SOMERSET, NJ - The Baha’is of FRANKLIN TOWNSHIP are preparing to mark the 200th anniversary of the birth of Bahá’u’lláh, the Founder of the Bahá’í Faith, on Oct. 22.
Plans underway include a celebration at the Holiday Inn in Somerset, NJ on Oct. 22 at 11 am.
Bahá’u’lláh (1817-1892) was a spiritual teacher Who announced in 1863 that He was the bearer of a new revelation from God. His teachings have spread around the world, forming the basis of a process of social transformation and community building which is unique in its global scope and the diversity of participants.
The Light of Unity Festival is a celebration of the transformative impact of Bahá’u’lláh’s teachings on the lives of families, neighborhoods, and communities around the country and the world. Bahá’u’lláh’s vision of the oneness of humanity is an antidote to the racial prejudice and materialism that are corroding American society.
The Light of Unity Festival is not an event but a series of activities generated at the grassroots level all around the country, which reinforce Bahá’u’lláh’s vision of the oneness of humanity and empower participants to contribute. Activities will include drama, music, art exhibits, storytelling, service projects, prayer and devotional programs. At the national level, the Bahá’í House of Worship in Wilmette, IL will host a nine-week series of programs beginning in early September on themes applying the principle of the oneness of humanity to contemporary challenges, including environmental justice, race relations, indigenous peoples, human rights, and the harmony of science and religion.
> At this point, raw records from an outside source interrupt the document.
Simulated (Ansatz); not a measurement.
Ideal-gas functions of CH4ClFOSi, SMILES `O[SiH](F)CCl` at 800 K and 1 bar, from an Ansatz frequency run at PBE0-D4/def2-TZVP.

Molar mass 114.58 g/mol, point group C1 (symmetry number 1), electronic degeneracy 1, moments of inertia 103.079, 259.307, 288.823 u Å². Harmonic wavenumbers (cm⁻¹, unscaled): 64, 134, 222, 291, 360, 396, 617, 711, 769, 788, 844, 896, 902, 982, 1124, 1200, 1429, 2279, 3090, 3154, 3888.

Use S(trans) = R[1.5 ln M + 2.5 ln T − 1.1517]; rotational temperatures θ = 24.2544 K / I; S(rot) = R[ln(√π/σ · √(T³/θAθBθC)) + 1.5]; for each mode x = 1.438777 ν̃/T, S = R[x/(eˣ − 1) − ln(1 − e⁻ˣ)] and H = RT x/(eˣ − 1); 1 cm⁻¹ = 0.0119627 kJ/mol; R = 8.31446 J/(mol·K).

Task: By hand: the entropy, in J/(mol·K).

To learn more and get involved, go to www.bahai.org.
What is the Light of Unity Festival?
The Light of Unity Festival is a celebration of the transformative impact of Bahá’u’lláh’s teachings on the lives of families, neighborhoods and communities around the country and the world. The Light of Unity Festival is not an event but a series of activities generated at the grassroots level all around the country, which reinforce Bahá’u’lláh’s vision of the oneness of humanity and empower participants to contribute. Activities around the world will include drama, music, art exhibits, storytelling, service projects, prayer and devotional programs.
Who is Bahá’u’lláh?
Bahá'u'lláh (1817-1892), whose name means “The Glory of God,” is considered by millions around the world as the Divine Educator for this age, Whose coming was foretold by all of the Divine Messengers of the past. In His writings, Bahá'u'lláh outlines a framework for the development of a global civilization which takes into account both the spiritual and material dimensions of human life. His teachings, centered around the recognition of the oneness of humanity, offer a compelling vision of a future world united in justice, peace, and prosperity.
Bahá'u'lláh’s coming was heralded by the Báb (1819-1850), meaning “the Gate.” The Báb declared His Divine Mission in 1844, which is considered the beginning of the Bahá’í Era--a new cycle of human history and social evolution.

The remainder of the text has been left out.